Section 22(1)(d) of the Attorneys Act reads:


Any person who has been admitted and enrolled as an attorney may on application by the society concerned be struck off the roll or suspended from practice by the court within the jurisdiction of which he practises -

. . .

(d) if he, in the discretion of the court, is not a fit and proper person to continue to practise as an attorney.’


Clearly, then the respondent, by virtue of the provisions of s 84A of the Attorneys Act had authority in the present matter to institute proceedings against the appellant for an order in terms of s 22(1)(d).

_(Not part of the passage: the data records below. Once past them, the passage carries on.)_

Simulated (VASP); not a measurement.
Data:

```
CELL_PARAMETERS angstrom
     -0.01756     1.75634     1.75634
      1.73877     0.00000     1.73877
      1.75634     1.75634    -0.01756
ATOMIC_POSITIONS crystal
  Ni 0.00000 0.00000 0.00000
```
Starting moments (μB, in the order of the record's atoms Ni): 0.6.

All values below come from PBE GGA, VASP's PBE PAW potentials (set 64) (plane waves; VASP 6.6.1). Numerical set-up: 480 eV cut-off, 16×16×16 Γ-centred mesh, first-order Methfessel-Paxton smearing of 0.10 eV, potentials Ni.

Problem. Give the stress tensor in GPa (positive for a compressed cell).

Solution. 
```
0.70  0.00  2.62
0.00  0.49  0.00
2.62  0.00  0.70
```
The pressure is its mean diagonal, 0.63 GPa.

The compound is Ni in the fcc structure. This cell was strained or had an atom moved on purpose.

[17] But, says counsel for the appellant, s 84A is unconstitutional in that its confers upon the respondent the power to supervise practitioners in the former TBVC8 States, whereas those practitioners are not members of the respondent. It appears from its judgment that the court a quo did not consider counsel’s submissions in this regard. This, to my mind, is not surprising. There is nothing in the appellant’s papers to substantiate the allegation of the unconstitutionality of s 84A. There is no mention of any provision of the Constitution to which s 84A is said to be contrary. In Prince v President, Cape Law Society and others9 Ngcobo J said:

Parties who challenge the constitutionality of a provision in a statute must raise the constitutionality of the provisions sought to be challenged at the time they institute legal proceedings. In addition, a party must place before the Court information relevant to the determination of the constitutionality of the impugned provisions. . . . The placing of the relevant information is necessary to warn the other party of the case it will have to meet, so as to allow it the opportunity to present factual material and legal argument to meet that case.’10


When asked on which provision of the Constitution the appellant relied for the alleged unconstitutionality of s 84A counsel was unable to point to any. Nothing further needs be said on this issue.


[18] The next issue to be considered is the complaint against the refusal of the court a quo to grant the appellant an extension of time within which to deliver his answering affidavit. Although it opposed the application, the respondent did not file opposing papers, understandably so, because the papers in respect of the application for a postponement were only delivered four days before the date of hearing of the main application.


[19] The appellant makes the following allegations in his affidavit in support of the application for an extension of time:

4 The reason why I am late for filing of the aforesaid documents is that I was unable to consult with counsel and my Attorneys of Record. I was failing to come to terms with my fate and couldn’t concentrate. In three previous consultations that we tried to have with my Attorneys of Record I broke down several times and couldn’t narrate my version of events thoroughly.


5 It is only yesterday that I was able to consult fully with counsel, Adv. Sikhwari. Unfortunately, it could not have been possible for Counsel to cause my Answering Affidavit on the merits to be drafted, typed, served to Appellant’s Attorneys and filed of Record.


6 I wish to state that Counsel is already at an advanced stage with preparations for my Answering Affidavit. However, it is my submissions that in the meantime, the matter may be heard on point in limine only, if this Honourable Court is pleased.


7 Another factor which has aggravated the delay is my health. For the past years my health has been deteriorating, more particularly after having been served with the papers for this Application.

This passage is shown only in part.